Ex-spouses deserve clarity on alimony reform

As published in the Sun Sentinal

An op-ed by Tripp Scott's Henny Shomar

The Florida Legislature passed an admirable reform of Florida’s laws on alimony and child custody last legislative session. But one part of this law is leaving some ex-spouses worrying about their futures, and they deserve certainty.

Prior to recent reforms, presiding judges could grant one of several forms: “Bridge the Gap” awards of two years or less; “Rehabilitative,” temporarily sustaining an ex-spouse restarting or establishing a career; “Durational” for a set period, primarily after a short- or moderate-duration marriage (as defined by Florida’s alimony statute, Section 61.08); and “Permanent” when one party lacked “the financial ability to meet … needs and necessities of life,” usually after a long marriage but also in shorter ones under exceptional circumstances.

But this basic alimony system was overdue for modernization. It was established back when wives were largely dependent on their husbands for income across the economic spectrum — many could not enter contracts or get credit, much less establish earning power. Today’s workplace accommodates full-time careers for women, many of whom, even those with children, have earning capacity even exceeding their husbands’.

Reflecting this growing economic independence, some advocates argued that longer-term alimony awards disincentivized recipient spouses from taking action to support themselves. Moreover, ex-spouses paying permanent alimony lamented their inability to retire on their own terms, in particular as the Florida Supreme Court had created a presumption of 65 years as a reasonable retirement age.

Then there’s the primary goal of most clients: bringing the arduous divorce process to a swift, just and predicable conclusion. This objective was undermined both by the wide latitude given to judges, which often led to very different results in comparable cases, and lack of clarity on grounds for modifying decrees. Modifications previously required a “substantial, material and unanticipated change in circumstances,” a provision Florida courts labeled an “extraordinary burden,” remarriage, or the establishment of a largely undefined “supportive relationship.”

But now, after more than a decade of attempts and three gubernatorial vetoes, the Florida Legislature has passed, and Gov. Ron DeSantis has signed, a bill addressing the need for modernization and providing greater certainty and finality to the process and aftermath.

The new law’s key step toward modernization was eliminating permanent alimony for requests pending or filed on or after July 1. Meanwhile, the bill streamlines alimony determinations through formulas largely based on length of marriage that limit, while not fully eliminating, judicial discretion in setting durational alimony awards.

The law also removes the burden that a change in circumstances be “unanticipated” and more clearly defines a “supportive relationship” as “provid(ing) financial or economic support equivalent to a marriage,” mandating that alimony or child support be modified or terminated in such cases. The bill also redefines retirement age to reflect Social Security Administration parameters — as early as 62 years — and allows consideration of customary retirement ages in payors’ professions, as well as codifying into law other factors the Supreme Court has previously suggested could be considered in determining potential relief from alimony awards.

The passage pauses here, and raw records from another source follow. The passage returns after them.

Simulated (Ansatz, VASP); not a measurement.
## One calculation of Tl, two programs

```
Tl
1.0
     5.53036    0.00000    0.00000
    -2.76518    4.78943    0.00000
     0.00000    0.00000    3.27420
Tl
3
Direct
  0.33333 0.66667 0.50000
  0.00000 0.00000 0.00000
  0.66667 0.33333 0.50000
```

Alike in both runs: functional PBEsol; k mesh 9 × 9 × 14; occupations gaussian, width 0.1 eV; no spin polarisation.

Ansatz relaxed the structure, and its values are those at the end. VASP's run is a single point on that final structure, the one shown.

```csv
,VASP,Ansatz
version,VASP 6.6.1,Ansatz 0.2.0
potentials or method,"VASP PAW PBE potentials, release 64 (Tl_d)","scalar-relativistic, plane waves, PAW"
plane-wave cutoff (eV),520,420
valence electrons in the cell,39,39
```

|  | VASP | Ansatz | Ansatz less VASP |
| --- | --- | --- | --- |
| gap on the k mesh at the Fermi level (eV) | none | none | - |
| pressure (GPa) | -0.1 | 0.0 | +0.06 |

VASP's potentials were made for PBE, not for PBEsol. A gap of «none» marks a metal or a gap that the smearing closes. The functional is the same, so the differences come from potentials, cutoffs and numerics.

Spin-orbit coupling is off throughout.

And that’s where the controversy arises. Many ex-spouses, especially older women who might have put their careers on hold to be full-time homemakers and are fully dependent on payments from their former husbands, fear that their awards will be upended and that they will be cast into poverty. Others made concessions as part of settlements — “vested” rights that DeSantis stated could be “impaired” in justifying a previous veto.

Will such decrees already in place, especially awards of permanent alimony, be subject to retroactive modification or not? One key factor in determining the ultimate answer: The Legislature rejected an amendment specifically barring modifications for existing decrees.

All of which means the issue will be up to the courts to settle, and vulnerable ex-spouses argue they’ll be tossed into a twilight zone of worry and uncertainty, defeating a key purpose of the reforms.

And they have a case — literally — unless the Legislature steps forward one more time in its next session and provides some needed clarification, either by barring retroactive modifications or setting clearer and potentially more stringent standards in setting aside long-term awards.

The bottom line: Big, game-changing divorce reforms have arrived in Florida, and for the most part, they properly reflect the need for the law to establish certainty and keep up with changing times. But one further tweak may well be needed to ensure the security of ex-spouses.